Leading Trump on Defense

Post by RedDuke » Sun Jan 20, 2019 11:19 pm

We've all heard the rule not to lead trump on defense because it helps your opponents more than it helps you. However, experienced players know that breaking the rules can sometimes be a good idea. This one, it seems like it would be a good idea to lead trumps on defense if you sense that the call is weak.

This happened to me in a recent game. I'm sitting in first seat with this:

(Card_J-S) (Card_K-C) (Card_10-C) (Card_A-H) (Card_J-D)

Turn card was (Card_A-C) .

I passed, figuring that I've got all suits blocked on the loner but I didn't want to take the risk of ordering up the dealer and then having to fight against him on the chance that he'd have something like the Right-Ace.

Second seat ordered up his partner.

At this point, I figured that second seat probably has Right+1 (either the 9 or the queen). Maybe he had the Ace of Diamonds or Ace of Spades too. I seriously doubted he had much else, especially with the Ace of Trump being in his partner's hand and me holding three trump including the left bower.

Knowing this, I also made a guess that the Ace might be the only trump the dealer had. With three in my hand, probably two in second seat's, and the ace in the dealer's, that leaves one trump unknown. The dealer might have it but I figured that most likely either my partner has it or it's in the kitty.

Going off this logic, I actually led the left rather than my green ace. My hope was that the maker would be forced to play the right and the dealer the ace. If that worked, then it would effectively leave me with the boss trump (the king) and possibly both boss trumps along with a green ace. This would set me up for a euchre.

The advice given on the site in the advanced section is to lead with your second highest trump when leading trump on defense. I didn't want to do this because the maker knew that his partner had the Ace. So if I led the king, unless he's a total moron he'd actually throw under me (with whatever his +1 was), leaving his partner to take the trick with the ace and leaving himself with the right and a guaranteed second trick. By leading the left, I figured that the right and hopefully the ace would fall, leaving me with a means to take control back and ultimately euchre the opponents.

The plan worked. I played the left, second seat overtrumped with the right, my partner showed void and threw off the ten of spades, dealer played the ace.

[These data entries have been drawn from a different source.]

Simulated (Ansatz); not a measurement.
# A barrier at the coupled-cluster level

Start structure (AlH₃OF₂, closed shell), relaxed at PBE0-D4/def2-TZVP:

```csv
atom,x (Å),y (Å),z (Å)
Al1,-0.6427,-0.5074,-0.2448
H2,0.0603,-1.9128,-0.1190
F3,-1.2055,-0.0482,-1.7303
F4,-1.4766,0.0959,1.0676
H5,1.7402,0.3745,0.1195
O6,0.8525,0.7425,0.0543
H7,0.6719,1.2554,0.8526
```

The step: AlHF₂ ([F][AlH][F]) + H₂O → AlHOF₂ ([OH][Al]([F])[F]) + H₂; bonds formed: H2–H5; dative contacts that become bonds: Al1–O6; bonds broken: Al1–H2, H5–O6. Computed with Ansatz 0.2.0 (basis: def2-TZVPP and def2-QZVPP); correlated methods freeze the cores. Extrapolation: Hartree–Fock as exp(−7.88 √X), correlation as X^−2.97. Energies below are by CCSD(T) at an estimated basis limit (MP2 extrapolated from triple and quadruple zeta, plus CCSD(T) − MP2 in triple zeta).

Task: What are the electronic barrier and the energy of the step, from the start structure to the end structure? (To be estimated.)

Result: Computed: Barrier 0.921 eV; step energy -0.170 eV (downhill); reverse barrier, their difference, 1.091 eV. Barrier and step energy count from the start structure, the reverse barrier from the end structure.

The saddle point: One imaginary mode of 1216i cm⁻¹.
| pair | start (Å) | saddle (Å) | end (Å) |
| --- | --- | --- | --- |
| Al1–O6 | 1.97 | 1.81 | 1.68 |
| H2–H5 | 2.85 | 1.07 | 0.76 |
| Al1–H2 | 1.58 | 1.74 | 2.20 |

Second seat led back the ace of diamonds. I took this with the ten of clubs, led back my king of trump to pull all the remaining trump (the nine - queen was in the kitty), then led the ace of hearts for the euchre.

What do you all think about my logic here? Would you have played this hand the same way?



Wes (aka the legend)
Posts: 306
Joined: Wed Jun 13, 2018 3:03 pm

Post by Wes (aka the legend) » Mon Jan 21, 2019 12:13 am

RedDuke wrote:
Sun Jan 20, 2019 11:19 pm
We've all heard the rule not to lead trump on defense because it helps your opponents more than it helps you. However, experienced players know that breaking the rules can sometimes be a good idea. This one, it seems like it would be a good idea to lead trumps on defense if you sense that the call is weak.

This happened to me in a recent game. I'm sitting in first seat with this:

(Card_J-S) (Card_K-C) (Card_10-C) (Card_A-H) (Card_J-D)

Turn card was (Card_A-C) .

I passed, figuring that I've got all suits blocked on the loner but I didn't want to take the risk of ordering up the dealer and then having to fight against him on the chance that he'd have something like the Right-Ace.
Good pass imo. Pass with the intention of passing in the 2nd round is the way I would play this.
RedDuke wrote:
Sun Jan 20, 2019 11:19 pm
Second seat ordered up his partner.

At this point, I figured that second seat probably has Right+1 (either the 9 or the queen). Maybe he had the Ace of Diamonds or Ace of Spades too. I seriously doubted he had much else, especially with the Ace of Trump being in his partner's hand and me holding three trump including the left bower.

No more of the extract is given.